Shortly before Christmas, Henning Kagermann reported directly to German Chancellor Angela Merkel.
As head of the national e-mobility initiative, the former chief of German software company SAP wanted to explain how it was going — that, in fact, there won’t be anywhere near 1 million e-cars on German roads by 2020, as the chancellor had proclaimed.
“Mister Electrocar” doesn’t want to speak yet of stepping down. But for months, his mood has been sinking as the chancellor fails to announce government help.
Mr. Kagermann also represents the mood at German carmakers BMW, Volkswagen and Daimler. BMW alone has invested more than €3 billion, or about $3.26 billion, in developing its electric car, the i3 − but with hardly any sales in Germany to show for it.

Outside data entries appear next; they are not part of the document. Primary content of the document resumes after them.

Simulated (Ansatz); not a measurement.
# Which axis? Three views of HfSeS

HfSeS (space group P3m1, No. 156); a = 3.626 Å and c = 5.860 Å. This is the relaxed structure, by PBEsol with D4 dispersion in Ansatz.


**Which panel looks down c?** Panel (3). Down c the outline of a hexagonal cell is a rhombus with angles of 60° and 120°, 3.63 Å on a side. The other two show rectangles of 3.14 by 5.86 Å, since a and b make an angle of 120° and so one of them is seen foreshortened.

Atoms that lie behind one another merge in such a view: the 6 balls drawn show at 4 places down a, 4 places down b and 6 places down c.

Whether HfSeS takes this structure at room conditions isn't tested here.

The political will is lacking in Germany, complains BMW’s head of sales and marketing, Ian Robertson. What’s needed, he demands, are government incentives for e-car buyers.
Policymakers say it’s difficult to explain why the car industry, despite earning billions, can’t successfully introduce new products on its own.
Like the rest of the industry, BMW is under pressure. From 2020, new cars will only be allowed to emit a maximum of 95 grams of CO2 per kilometer.
This is where e-mobility is supposed to help in meeting E.U. guidelines, to balance out greater emissions for large sedans.
But so far the government has relied on “market and competition” as “the best driver for innovation.” That has meant “no buyer’s premium” for electric cars, but rather other incentives like being able to drive in the bus lane.
Meantime, the e-car boom has failed to materialize. Even worse, vehicles that emit less than 50 grams of CO2 per kilometer will no longer be exempted from motor vehicle taxes for ten years, but five years instead.
The industry continues to insist on a buyer’s premium.
Working for the German automobile industry association back in May, Munich-based consulting firm Roland Berger determined sales price was the major deciding factor for both private and commercial customers.
With a subsidy of €2,500 per hybrid vehicle, and €5,000 for purely battery-driven vehicles, the goal could just barely be met, the consultant said. The estimated cost by 2020: €4.5 billion.
Budget policymakers for the coalition parties — the center-right Christian Democrats and Christian Social Union, along with the center-left Social Democrats — said no.
Environmental organizations are also fighting what they call “gifts for the car industry” — even if the Greens welcomed campaigning by the economic minister, Sigmar Gabriel, for a buyer’s premium this week. It could “introduce the swing away from oil in traffic,” said Anton Hofreiter, who chairs the Alliance ‘90/ Greens parliamentary group.
The federal transportation minister, Alexander Dobrindt, rejects a buyer’s premium and argues for a special write-off for commercial vehicles.
Members of the coalition, including vice chairman of the CDU/CSU parliamentary group, Ralph Brinkhaus, are also opposed to a buyer’s incentive. “I consider it questionable to overload the tax law with funding objectives,” he said.
Budget and finance policymakers are at best ready to make small concessions. For instance, they might do without taxing the cash value benefit when an employee charges his car at his workplace.
Budget policymaker Norbert Brackmann of CDU stressed: “There is no fresh money.”
The reason, policymakers say, is because it’s difficult to explain why the car industry, despite earning billions, can’t successfully introduce new products on its own.
Other solutions are being discussed. The SPD, for instance, is campaigning for a bonus system — in which a new car that emits more than 95 grams of CO2 per kilometer would be made more expensive, with that added charge used to make e-cars cheaper. In that way, up to €600 million per year could be redistributed.
But the premium car producers, with their luxury-segment vehicles, are fighting this because they’re afraid of subsidizing foreign carmakers.
On Monday, the government and coalition will meet for talks with the chief of staff of the German chancellery, Peter Altmaier. After all, Ms. Merkel wanted to announce on February 5 how her ambitions for e-mobility were going.
Sources inside the coalition say if things get doubtful, she’ll retract the goal of 1 million e-cars by 2020.
Daniel Delhaes reports on politics, transport and airlines from Handelsblatt's Berlin office. Markus Fasse covers the aviation and automobile industries. To contact the authors: [email protected], [email protected]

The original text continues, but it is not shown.